With 20 as average - coverage is about 3480 and for 30 – 2750
If you will "compress" sql a little by removing spaces and AS , etc. you can make it respectively:
5400, 3800, 2970 for respectively 10, 20, 30 chars
So, I would say – Yes/Agree – it most likely reach limit before 5K in real case
So, secondly, let’s see if this is actually a big of a problem!
Just as an example, assume you need 6K categories. Let’s see how you can split this to two batches (assuming that 3K scenario does work as per initial solution)
What we need to do is to split categories to two groups – just based on category names
So first group will be - BETWEEN ‘cat1’ AND ‘cat3000’
And second group will be – BETWEEN ‘cat3001’ AND ‘cat6000’

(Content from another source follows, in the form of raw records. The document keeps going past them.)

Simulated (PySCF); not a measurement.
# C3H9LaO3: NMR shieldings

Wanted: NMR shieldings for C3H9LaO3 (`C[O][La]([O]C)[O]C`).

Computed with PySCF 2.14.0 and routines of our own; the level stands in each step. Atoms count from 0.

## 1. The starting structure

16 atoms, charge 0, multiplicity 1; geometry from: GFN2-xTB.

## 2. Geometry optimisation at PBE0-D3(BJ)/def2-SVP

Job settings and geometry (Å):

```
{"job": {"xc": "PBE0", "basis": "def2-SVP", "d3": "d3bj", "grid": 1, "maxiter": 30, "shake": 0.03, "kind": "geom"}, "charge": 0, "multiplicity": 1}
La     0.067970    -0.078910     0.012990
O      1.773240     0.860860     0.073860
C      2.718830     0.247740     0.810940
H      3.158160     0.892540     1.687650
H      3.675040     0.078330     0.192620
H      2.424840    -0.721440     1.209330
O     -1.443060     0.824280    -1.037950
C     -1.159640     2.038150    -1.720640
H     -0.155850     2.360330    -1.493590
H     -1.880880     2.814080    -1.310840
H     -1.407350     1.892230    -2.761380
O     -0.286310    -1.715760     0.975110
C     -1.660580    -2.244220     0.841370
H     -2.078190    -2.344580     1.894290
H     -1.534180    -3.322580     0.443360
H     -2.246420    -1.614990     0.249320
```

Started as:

So, now run both groups with Step1 and Step2 with temp1 and temp2 tables as destination
In Step 1 – add (to the very bottom of query - after FROM categories
WHERE cat BETWEEN ‘cat1’ AND ‘cat3000’
for first batch, and
WHERE cat BETWEEN ‘cat3001’ AND ‘cat6000’
for second batch
Now, proceed to Step 3
Step 3 – Combining partial results
#standardSQL
SELECT * EXCEPT(id2)
FROM temp1 FULL JOIN (
SELECT id AS id2, * EXCEPT(id) FROM temp2
) ON id = id2
-- ORDER BY id
You can test last logic with below simple/dummy data
WITH temp1 AS (
SELECT 1 AS id, 1 AS is_A, 0 AS is_B UNION ALL
SELECT 2 AS id, 0 AS is_A, 1 AS is_B UNION ALL
SELECT 3 AS id, 1 AS is_A, 0 AS is_B
),
temp2 AS (
SELECT 1 AS id, 1 AS is_C, 0 AS is_D UNION ALL
SELECT 2 AS id, 1 AS is_C, 0 AS is_D UNION ALL
SELECT 3 AS id, 0 AS is_C, 1 AS is_D
)
Above can easily be extended to more than just two batches
Hope this helped
Explain my problem with sample.
I have three tables ledger, balance, group.
Columns are
ledger ---> no, name, groupno
balance --> ledgerno, balance
group --> groupno, groupname, undergroupno
I want to show the ledger with top most parent which has balance > 0.
ledger
no name groupno
1 A 5
2 B 4
balance
ledgerno balance
1 100
2 200
group
groupno groupname undergroupno
1 AA 0
2 BB 0
3 CC 1
4 DD 1
5 EE 1
6 FF 1
7 GG 2
8 HH 2
9 II 2
10 JJ 2
So I want the result like this:
name balance
AA
CC
DD
B 100
EE
A 100
FF
I tried the below with query but it does not show the right results
WITH rel AS (
SELECT groupname, amount
FROM (
WITH RECURSIVE rel_tree AS (
SELECT groupno, groupname, undergroupno
FROM "group"
WHERE undergroupno = 0
UNION ALL
SELECT groupno, groupname, undergroupno
FROM balance b
INNER JOIN ledger l ON l.no = b.ledgerno
INNER JOIN "group" g ON g.groupno = l.groupno AS tt
INNER JOIN rel_tree r ON r.groupno = tt.undergroupno
)
SELECT *, 0 AS amount
FROM rel_tree
GROUP BY groupno, groupname, undergroupno
)
SELECT *
FROM rel
UNION ALL
SELECT groupname, amount
FROM (
SELECT name AS groupname, balance AS amount, groupname AS ord
FROM balance b
INNER JOIN ledger l ON l.no = b.ledgerno
INNER JOIN "group" g ON g.groupno = l.groupno) AS ta
INNER JOIN rel ON rel.groupname = ta.ord
Using postgresql 9.3
First of all, NEVER EVER use a SQL reserved word as a name for a table or a column. NEVER. EVER. Below I use grp instead of group.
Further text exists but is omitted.